By Richard Cabut
The First Post
We need more rebellious music to match our inflammatory times, says richard cabut
Contemporary political rock culture is characterised by the image of Bob Geldof with his arm thrown cosily around the shoulders of Tony Blair.
The music scene wasn’t always so servile. In the 1980s, the anarchist punk band Crass railed against authority rather than embracing it. So articulate were Crass in their espousal of anti-consumerism, self-rule and – against the background of the Falklands War – peace, that questions were asked in parliament.
They sold a phenomenal 2 million-plus records which, it is said, helped to inspire everyone from the anarcho-punks to the anti-globalisation movement.
So where, in these inflammatory times ripe with the necessity for action, has that good old anarcho spirit gone? Where are the songs and gigs screaming about Iraq/Iran, or about the sheer boredom of celebrity culture?
Crass, as a new biography by George Berger reminds us, politicised a whole generation – but unfortunately not this one. This lot are happy to leave it all to sanctimonious, self-publicist Geldof and Bush-toady Bono – although how these people, who show their love of the world by flattering those who are busy messing it up, retain any credibility is something of a mystery.

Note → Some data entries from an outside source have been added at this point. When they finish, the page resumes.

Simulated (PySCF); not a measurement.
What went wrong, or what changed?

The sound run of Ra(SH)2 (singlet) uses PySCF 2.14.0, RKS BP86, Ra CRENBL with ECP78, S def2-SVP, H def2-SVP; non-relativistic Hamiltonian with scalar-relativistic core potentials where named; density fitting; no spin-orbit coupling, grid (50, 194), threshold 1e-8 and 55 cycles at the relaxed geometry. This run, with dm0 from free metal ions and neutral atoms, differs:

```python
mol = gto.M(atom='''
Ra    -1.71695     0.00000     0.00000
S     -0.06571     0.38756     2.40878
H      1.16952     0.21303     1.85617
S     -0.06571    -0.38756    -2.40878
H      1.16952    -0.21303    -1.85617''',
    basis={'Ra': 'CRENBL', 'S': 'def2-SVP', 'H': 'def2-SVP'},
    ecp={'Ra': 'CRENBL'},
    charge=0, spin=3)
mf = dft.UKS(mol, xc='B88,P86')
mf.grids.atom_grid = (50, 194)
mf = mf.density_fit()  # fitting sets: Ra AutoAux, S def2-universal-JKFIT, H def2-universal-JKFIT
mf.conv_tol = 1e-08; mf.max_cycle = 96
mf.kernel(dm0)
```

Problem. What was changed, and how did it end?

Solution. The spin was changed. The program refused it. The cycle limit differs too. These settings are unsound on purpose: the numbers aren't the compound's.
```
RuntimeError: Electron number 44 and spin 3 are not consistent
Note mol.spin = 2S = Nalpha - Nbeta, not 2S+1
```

Then there’s Coldplay, whose turgidity gives singer Chris Martin’s favourite worthwhile causes a bad name by association, and eco-dabblers like Damon Albarn and Radiohead’s Thom Yorke. Meanwhile, Mercury Prize winners the Arctic Monkeys are happy to take punk’s spikey lustre, but have decided its ethos doesn’t look good on the dance-floor.
In the light of such limpness, what we need is a committed, oppositional and, yes, anarchic, rock culture to kick up a rebellious stink once more. Arise, kids, you’ve got nothing to lose but your chainstores – which, I suspect, is the problem in a nutshell.